A Comedy Parodying Nic Cage’s Life Is Somehow the Best Cage Movie In Decades
It feels like Nic Cage has been making movies forever. And no, that’s not me making a bad joke about how he’s supposedly been alive since the Civil War (though that would explain a lot). While it’s evident his glory days are in the past, he’s pulled off the impossible in his latest film. Not only does Nic Cage feel relevant again, but he does so by parodying his own career. The Unbearable Weight of Massive Talent not only pokes constant fun at itself but repeatedly breaks the fourth wall. It’s a buddy movie, a quasi biography, and even an action flick. And somehow, it doesn’t trip over its own feet, not once. Keep reading to see why this isn’t only a must-watch film, but the best Nic Cage movie in ages.
The movie starts unexpectedly, with a young Hispanic couple watching Con Air in their home. The woman is remarking how much she loves Cage’s acting when something even stranger happens. The doorbell rings, and the boyfriend goes to grab their food delivery, only to be met by armed, masked men. They quickly burst in, knocking the couple unconscious and taking them hostage. Honestly, the result of this sequence was that I suspected that the rest of The Unbearable Weight of Massive Talent was just some fever dream in the girl’s head for most of the movie. But rest assured, that’s not the case.

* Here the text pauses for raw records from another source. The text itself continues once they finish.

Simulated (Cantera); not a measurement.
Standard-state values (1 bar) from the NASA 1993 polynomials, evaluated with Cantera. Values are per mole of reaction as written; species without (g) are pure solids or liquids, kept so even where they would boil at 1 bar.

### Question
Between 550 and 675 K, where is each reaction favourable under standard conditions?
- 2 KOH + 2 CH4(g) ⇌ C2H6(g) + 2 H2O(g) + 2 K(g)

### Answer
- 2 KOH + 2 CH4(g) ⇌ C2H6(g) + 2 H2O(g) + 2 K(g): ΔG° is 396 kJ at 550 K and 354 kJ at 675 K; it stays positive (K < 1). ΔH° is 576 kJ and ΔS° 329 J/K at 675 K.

The first arc of the movie is all about the woes of Nic Cage. He’s trying his best, constantly working, but is cognizant that’s not enough. He has massive debts, he’s separated from his wife, he’s ridiculed by most people and just needs one good break to reboot his career. He thinks the he’s found just that, but then he goes too hard and scares off the director. Cage’s agent Fink is portrayed by none other than Neil Patrick Harris, who delivers every scene with a wink and a nod. While Fink may not have Nic’s best interests at heart, he has one more opportunity for him. An eccentric billionaire wants Cage at his birthday party. So the newly down on his luck Cage grudgingly agrees, thinking this will be the last gasp before he quits acting forever.
I will say, one of my favorite elements of this arc, other than Nic’s awkward relationship with his young daughter and estranged wife, is his doppleganger Nicky. Only Nic can see and hear him, and he’s essentially Cage’s worst instincts brought to life. He’s arrogant, manipulative and power hungry. He’s also eerie, like some uncanny valley version of Cage. I’m sure it’s still Nic acting as him with some visual filter in play, but Nicky is utterly strange and totally hilarious. Especially when he convinces Nic to do the wrong thing before making out with him for a really long minute.
Actually, as a quick side note, I thought Nicky was a herald of more dopplegangers to come in the movie. I was actually envisioning a whole cadre of them, arrayed in a circle inside Cage’s mind, not unlike in the horror movie Split. Because honestly, there has to be more than one voice calling the shots in Nicolas Cage’s head. But sadly, only Nicky showed up in Massive Talent. And honestly, I better quit before I give the actor ideas for extended sequels.
Where things really start to pick up, and transition from quasi biography to buddy film, is when Nic takes Fink’s offer and winds up on the island of Mallorca. He’s there because Javi Gutierrez, played pitch-perfect by Pedro Pascal, is a super fan of the actor. He wants Cage to star in a movie he’s written a script for. Suffice to say, once Cage finds out, he’s not eager for the opportunity. But somehow, despite how clingy and emotionally open Javi is, Cage and him develop a genuine friendship. Which makes it awkward that Tiffany Haddish’s character believes Javi is a cartel boss.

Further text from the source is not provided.